Using Olefin Metathesis To Produce Macrocyclic Products

Molecules containing twelve or more atoms within at least one large ring are called macrocyclic compounds or macrocycles. At the beginning of the 20th century, the synthesis or even existence of macrocycles was questioned by many chemists.

One of the pioneers, a Croatian-Swiss scientist Leopold Ružička[1] in his Nobel lecture stated: “I was hindered (…) by the general prejudice, shared by myself, against the probability of the existence of a 15- and a 17-membered ring”. But despite this bias, he is today famous for proving in 1923 that muscone and civetone—valuable perfume ingredients—obtained from the musk deer (Moschus moschiferus)[2] and the civet cat[3] (Viverra civetta) are in fact macrocyclic compounds.

Actually, these were the very first natural products shown to have macrocyclic rings in their structure. A short time later Ružička accomplished a groundbreaking, although low yielding, first chemical synthesis of such macrocycles by thermolysis of cerium or thorium dicarboxylic acids salts.

Fig. 1. Siberian musk deer and African civet cat. Credit: “Siberian Musk Deer” by ErikAdamsson licensed under CC0. “Civettictis civetta” by Николай Усик / http://paradoxusik.livejournal.com/ licensed under CC-BY-SA 3.0. Both images via WikiCommons.
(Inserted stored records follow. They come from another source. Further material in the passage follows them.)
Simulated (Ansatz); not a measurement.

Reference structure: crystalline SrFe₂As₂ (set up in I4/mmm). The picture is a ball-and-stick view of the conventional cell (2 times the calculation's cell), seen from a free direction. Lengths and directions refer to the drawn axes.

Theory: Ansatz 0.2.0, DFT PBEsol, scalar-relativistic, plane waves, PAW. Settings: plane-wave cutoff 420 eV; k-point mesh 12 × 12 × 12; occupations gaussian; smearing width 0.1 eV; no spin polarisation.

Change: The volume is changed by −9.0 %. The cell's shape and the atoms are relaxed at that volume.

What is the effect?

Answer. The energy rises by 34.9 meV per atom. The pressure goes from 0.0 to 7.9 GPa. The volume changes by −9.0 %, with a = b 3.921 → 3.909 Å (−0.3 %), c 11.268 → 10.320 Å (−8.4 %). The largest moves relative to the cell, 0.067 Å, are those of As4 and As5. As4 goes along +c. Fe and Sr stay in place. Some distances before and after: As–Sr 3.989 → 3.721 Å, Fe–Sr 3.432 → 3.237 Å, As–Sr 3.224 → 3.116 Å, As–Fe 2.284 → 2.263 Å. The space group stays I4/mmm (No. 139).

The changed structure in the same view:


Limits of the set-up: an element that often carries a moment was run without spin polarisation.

In recent years an enormous progress in the synthesis of macrocyclic compounds has been made, however, macrocyclizations are still considered as challenging transformations. According to the commonly accepted paradigm (adopted from Jacobson-Stockmayer polymer theory), the balance between the desired macrocycle and undesired oligomers and polymers is ultimately controlled by the concentration, and high concentrations favor intermolecular reactions, while high dilutions favor the macrocyclization.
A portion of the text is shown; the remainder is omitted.